ORLANDO — Sunday's final group at the Diamond Resorts Tournament of Champions is an interesting one. Inbee Park, leading by two, and Sei Young Kim start the 2020 LPGA season with different levels of momentum. Kim has the most of anyone on tour: the 10-time LPGA winner won the most recent LPGA event, the 2019 CME Group Tour Championship. Park, on the other hand, hasn't won an event since 2018 and has only played in six events since July 2019. Kim played 25 events to Park's 17 last season.
It's a surprise that Park is even in the field at the Diamond Resorts Tournament of Champions: She hasn't begun her competitive season in January since 2016. This year is different because it's an Olympic year. Park, a 19-time winner on the LPGA Tour, isn't among the top four South Korean players on the Olympic ranking list. She needs to rack up high finishes to move up the points list from sixth to at least fourth in time for Tokyo, where she would be defending the gold medal she won in Rio in 2016.
Kim is currently ranked third on that list.
The differences between the two players extend to their games.
"She's very consistent," Kim says of Park's game. "It's very opposite my character."
Kim went on to commend Park's ability to stay calm, regardless of what happens during the tournament. Kim's style of play is more aggressive, and as such, has the ability to produce a lot of birdies. That was on full display at Tranquilo Golf Course on Saturday, where Kim had a stretch of four birdies in a row on the back nine.

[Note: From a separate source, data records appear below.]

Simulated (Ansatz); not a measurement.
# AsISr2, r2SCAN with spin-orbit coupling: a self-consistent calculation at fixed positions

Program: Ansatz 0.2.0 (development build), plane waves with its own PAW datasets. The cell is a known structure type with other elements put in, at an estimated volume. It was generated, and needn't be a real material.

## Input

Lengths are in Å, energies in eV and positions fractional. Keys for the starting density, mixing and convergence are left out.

The two players have gone up against each other in the final group on Sunday in two previous LPGA events. In 2015, they were in the final group at the Lotte Championship. It came down to a playoff, where Kim holed her approach shot on the first playoff hole to win. Later that year, they played in the final group at the KPMG Women's PGA Championship. Park won by five shots.
Kim says she likes being paired with Park. She remembers being a young player, looking up to Park, who is five years her senior. Since joining the tour and getting to know Park better, Kim says she's learned a lot from her. The advice that has stood out most to Kim, who is now 26, is how Park talks about finding a balance between golf and life outside of golf. Kim says she still has some work to do in that regard. "Personally, I always push myself too much," she says.
Though both players are different, they have arrived in a place with which they are both familiar: vying to win a golf tournament.
"I have one more day, and I feel good about my game," Park said. " So hopefully I can keep this going."